Window and Balcony Safety

13
Mar

 

With the Spring now approaching and the weather warming up we provide advice on assessing window and balcony safety.

Whilst it is appreciated that during the warmer months guests will want to aid ventilation and access  balconies it is important to ensure that this is achieved without compromising safety.

It is imperative that as a business you make a precautionary judgement as to the safety of windows and balconies. This is a health and safety obligation and should be facilitated through the completion of a risk assessment.

If windows and balconies are designed in the same way through out a building then a general assessment may be sufficient identifying potential hazards such as persons or objects falling, evaluating the likelihood of this happening and detailing how controls help reduce it further.

If, however, building design / age means that window styles vary specific assessments may be required for specific areas.

It can be extremely costly to eliminate the hazard associated with windows and balconies and would require securing openings and major investment in air conditioning equipment. This is generally an unreasonable investment to expect to have to make. A risk assessment, however, with sensible and proportionate controls is not.

It just takes one incident such as the fatal ‘planking’ accident in Queensland, Australia this week to bring the eyes of the media onto your business even if the building integrity is sound and management procedures are in place.

 Factors to consider when evaluating risk associated with windows and balconies:- (the list is not exhaustive)
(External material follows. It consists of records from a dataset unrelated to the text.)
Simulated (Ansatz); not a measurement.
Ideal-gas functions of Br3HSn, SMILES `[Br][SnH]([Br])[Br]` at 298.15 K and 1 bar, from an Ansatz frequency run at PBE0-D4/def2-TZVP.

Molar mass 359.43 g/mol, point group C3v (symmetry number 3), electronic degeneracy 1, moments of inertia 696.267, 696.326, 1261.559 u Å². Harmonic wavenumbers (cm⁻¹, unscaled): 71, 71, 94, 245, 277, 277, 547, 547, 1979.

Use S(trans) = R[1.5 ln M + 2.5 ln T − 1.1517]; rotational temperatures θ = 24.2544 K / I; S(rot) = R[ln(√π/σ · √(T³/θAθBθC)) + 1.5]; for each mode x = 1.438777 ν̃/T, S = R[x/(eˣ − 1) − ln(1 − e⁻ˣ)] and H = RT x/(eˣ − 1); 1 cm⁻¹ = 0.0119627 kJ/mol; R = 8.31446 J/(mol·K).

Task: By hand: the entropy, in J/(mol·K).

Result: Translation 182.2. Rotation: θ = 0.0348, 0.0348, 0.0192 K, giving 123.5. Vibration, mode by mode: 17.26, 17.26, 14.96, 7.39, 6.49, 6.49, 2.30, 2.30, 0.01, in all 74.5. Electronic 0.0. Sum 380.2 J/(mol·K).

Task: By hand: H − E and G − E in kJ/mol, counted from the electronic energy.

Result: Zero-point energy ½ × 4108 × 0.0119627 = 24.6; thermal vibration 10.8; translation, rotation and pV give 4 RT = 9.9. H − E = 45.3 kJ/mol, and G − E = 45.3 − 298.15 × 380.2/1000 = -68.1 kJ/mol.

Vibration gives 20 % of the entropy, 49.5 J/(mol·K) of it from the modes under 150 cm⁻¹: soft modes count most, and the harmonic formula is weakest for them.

  •  The height above ground level of the window / balcony.
  • The integrity and condition of the window / balcony fabric
  • The positioning of furniture / planters near windows / balconies which have the effect of lowering the balcony height.
  • The level of supervision / management control in the vicinity of the window / balcony
  • The efficacy of a smoking policy. (does this give rise to unauthorised smoking in areas that compromise safety?)
  • The nature of the clientele – families, children, students. Behaviour patterns and alcohol / substance abuse.
  • Existing levels of signage / information on safe use.
  • Maintenance / housekeeping checks and records.

 

Action recommended

 Complete or review separate risk assessments on the use of windows and (where applicable) balconies

  • Ensure that window restrictors are fitted correctly on windows that could be a risk if open. It is recommended that windows open no more than 100mm.(10cm)
  • Ensure that there is a method in place for checking that the restrictors are operating effectively. Housekeeping staff should have this on their room servicing checklist.
  • Balconies must meet building regulation requirements with a handrail of 1.1m, infill to avoid objects falling and designed to inhibit climbing on horizontal sections.